This year's 50 per cent rise in the Shanghai Composite Index, comes on top of a 130 per cent increase in 2006. The market shrugged off a one-day drop of nearly nine per cent on 27 February, a correction blamed for a subsequent sell-off on US and European bourses.
That slide was prompted by investor panic over reports that officials might reimpose a capital gains tax. Although China's security markets are not important in global terms - only 3 per cent of investment comes from abroad - investors seemed to read it as a bellwether for the overall state of the economy. The media are full of stories of people getting rich quick - wily pensioners and canny schoolkids making millions through lucky deals - prompting comparisons with the happy-go-lucky atmosphere in America before the Wall Street Crash in 1929.

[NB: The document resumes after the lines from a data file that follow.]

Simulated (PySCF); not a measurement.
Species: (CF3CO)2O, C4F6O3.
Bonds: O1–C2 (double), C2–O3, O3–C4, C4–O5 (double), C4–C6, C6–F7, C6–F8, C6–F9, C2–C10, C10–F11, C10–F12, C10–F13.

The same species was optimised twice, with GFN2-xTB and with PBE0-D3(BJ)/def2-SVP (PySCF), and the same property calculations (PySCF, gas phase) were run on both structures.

Fears of a stock-market frenzy have prompted officials to warn against irrational exuberance. The prospect of millions of inexperienced retail investors losing everything if the stock market were to crash would have politically destabilising effects that the government, which keeps a tight grip on single-party rule, is not prepared to risk. If the Chinese market does crash, it will have a major impact on other global markets, depending on what point in the cycle it hits.
Economists are wary of calling the current market rise a bubble, but they are seeking measures to stop expansion before a bubble emerges. Jonathan Anderson, chief economist for Asia at UBS in Hong Kong, reckons the Beijing government is close to intervening. "It's true that 'traditional' macro-policy tools like base money constraints or interest-rate hikes don't have much impact on the equity market," said Mr Anderson. "However, unlike the US or other developed markets, the Chinese regulators have no qualms about using direct administrative tools to affect asset markets once they reach a consensus that something needs to be done. We believe that the recent A-share market gains have brought the authorities to that point," he said. "We already saw the full gamut brought to bear on the property sector, and we expect further use of administrative restrictions on the equity side as well," said Mr Anderson.
People are crowding into shares because there are few enough other vehicles around to invest your money in. The government has clamped down on speculation in the property market to stop housing costs soaring, interest on bonds is low, and most individuals are not allowed to invest abroad. Even though the savings rate in Chinese families is high at up to 40 per cent of incomes, bank accounts pay just 3 per cent interest - less than the rate of inflation.
Many new investors lack basic knowledge of the stock market and the China Securities Regulatory Commission (CSRC) has called on stock exchanges, securities dealers and other authorities to educate investors about the risks of investment. They want the institutions to tell investors that shares can go up as well as down, and not to use all their savings or mortgage their apartments to invest in stocks.
Zhou Zhengqing, a top financial adviser on the National People's Congress Standing Committee and a former chairman of the China Securities Regulatory Commission, said he believed share-owning culture was developing well in China, but urged patience.
"Compared with mature markets, China's securities market is still in its infancy. The quality of investors is not high enough. The regulatory system is not mature enough. We must improve risk education for new investors and ensure they have a clear understanding of the risks ahead," Mr Zhou told the People's Daily.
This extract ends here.